Asphaltene, a carbon-rich bitumen byproduct, could be used to make carbon fibre.

Bitumen extracted from Canada’s oil sands is usually either refined in Canada to produce products such as diesel, gasoline and aviation fuel, or it’s diluted (to reduce viscosity, allowing bitumen to flow through pipelines) and sold to other markets and refiners. But carbon-rich bitumen could be the source of several value-added products that don’t involve combustion by the end user, which is what happens when refined products are as for transportation fuels.

One such opportunity might not only lower emissions by avoiding combustion, but also create a new industry subsector to supply the automotive and construction industries with a highly coveted material: carbon fibre.

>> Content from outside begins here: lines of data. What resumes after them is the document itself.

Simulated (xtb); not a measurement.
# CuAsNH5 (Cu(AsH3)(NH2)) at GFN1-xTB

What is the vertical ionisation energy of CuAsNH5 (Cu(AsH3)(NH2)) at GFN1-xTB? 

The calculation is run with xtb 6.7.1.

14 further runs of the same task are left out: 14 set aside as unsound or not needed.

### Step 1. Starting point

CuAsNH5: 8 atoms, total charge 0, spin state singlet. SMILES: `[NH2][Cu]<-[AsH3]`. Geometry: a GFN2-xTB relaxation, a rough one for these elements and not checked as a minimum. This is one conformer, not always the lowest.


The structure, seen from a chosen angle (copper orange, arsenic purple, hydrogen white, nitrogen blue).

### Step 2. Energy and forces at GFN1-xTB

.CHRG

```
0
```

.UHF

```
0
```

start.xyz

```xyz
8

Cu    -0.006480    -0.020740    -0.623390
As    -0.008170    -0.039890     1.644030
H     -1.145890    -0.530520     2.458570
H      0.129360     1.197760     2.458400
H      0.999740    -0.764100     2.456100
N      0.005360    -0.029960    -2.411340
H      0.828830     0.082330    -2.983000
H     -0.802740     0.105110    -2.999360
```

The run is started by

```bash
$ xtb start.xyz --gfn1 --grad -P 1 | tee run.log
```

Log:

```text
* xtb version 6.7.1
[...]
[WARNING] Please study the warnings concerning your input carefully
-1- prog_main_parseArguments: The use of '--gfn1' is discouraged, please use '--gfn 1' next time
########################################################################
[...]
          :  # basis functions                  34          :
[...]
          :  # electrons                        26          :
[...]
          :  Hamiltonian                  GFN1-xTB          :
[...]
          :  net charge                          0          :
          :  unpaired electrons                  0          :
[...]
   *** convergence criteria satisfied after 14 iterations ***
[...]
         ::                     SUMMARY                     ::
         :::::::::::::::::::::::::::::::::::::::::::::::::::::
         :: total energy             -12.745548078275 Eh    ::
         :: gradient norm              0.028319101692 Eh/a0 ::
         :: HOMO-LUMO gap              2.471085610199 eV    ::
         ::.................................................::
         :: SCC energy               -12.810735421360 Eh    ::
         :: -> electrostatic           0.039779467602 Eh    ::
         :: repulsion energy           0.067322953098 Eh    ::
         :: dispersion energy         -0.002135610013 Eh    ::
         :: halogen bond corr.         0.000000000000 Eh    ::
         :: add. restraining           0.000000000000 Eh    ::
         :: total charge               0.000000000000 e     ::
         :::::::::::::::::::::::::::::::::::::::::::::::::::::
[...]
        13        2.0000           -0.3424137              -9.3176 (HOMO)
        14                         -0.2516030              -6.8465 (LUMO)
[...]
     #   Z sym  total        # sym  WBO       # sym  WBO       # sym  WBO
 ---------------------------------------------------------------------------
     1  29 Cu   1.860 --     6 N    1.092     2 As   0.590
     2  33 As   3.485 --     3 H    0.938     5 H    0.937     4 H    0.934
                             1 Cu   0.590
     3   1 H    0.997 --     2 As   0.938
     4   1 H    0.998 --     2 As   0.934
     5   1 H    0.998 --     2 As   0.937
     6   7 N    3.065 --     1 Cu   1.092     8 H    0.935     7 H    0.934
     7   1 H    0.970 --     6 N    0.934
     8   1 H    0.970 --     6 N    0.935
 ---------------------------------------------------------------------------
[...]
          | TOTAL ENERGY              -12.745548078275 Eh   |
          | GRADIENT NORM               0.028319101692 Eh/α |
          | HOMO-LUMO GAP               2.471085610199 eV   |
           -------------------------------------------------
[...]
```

This innovation could take advantage of a troublesome component of bitumen – asphaltene. This compound, which makes bitumen thick and heavy, typically comprises 15 to 18 per cent of a barrel of bitumen and is normally a byproduct of the extraction process, left behind when lighter fractions are drawn off to make refined fuels. Currently asphaltene can be used for road paving, making shingles or as waterproofing for building foundations. But using asphaltene to create carbon fibre has potential to significantly boost the value of every barrel of bitumen.

Alberta Innovates issues a challenge

Carbon fibre is lightweight but very strong and has many potential applications in different industries including the manufacture of automotive parts. Because carbon fibre has half the weight and twice the strength of steel, it can dramatically increase fuel efficiency in automobiles, thereby reducing greenhouse gas emissions significantly.

Alberta Innovates believes this opportunity is achievable. Traditionally, carbon fibre is manufactured using natural gas liquids as a feedstock, but a recent report commissioned by Alberta Innovates indicates there could be a significant potential to produce carbon fibre using feedstock from Canada’s oil sands. In fact, it could become a billion-dollar industry.

In January 2020, Alberta Innovates launched a $15 million incentive to commercialize technologies to create carbon fibre from asphaltene. This is the first part of the Alberta Innovates Carbon Fibre Grand Challenge, a three-phased contest that runs until 2024. Over that time, three grand prizes of $3 million will be awarded. Winners must produce at least 10 kilograms of carbon fibre per day with scalability to more than 250 tonnes per day, while keeping process cost down. Eventually the province would like to see 100,000 barrels of bitumen per day used for carbon fibre production.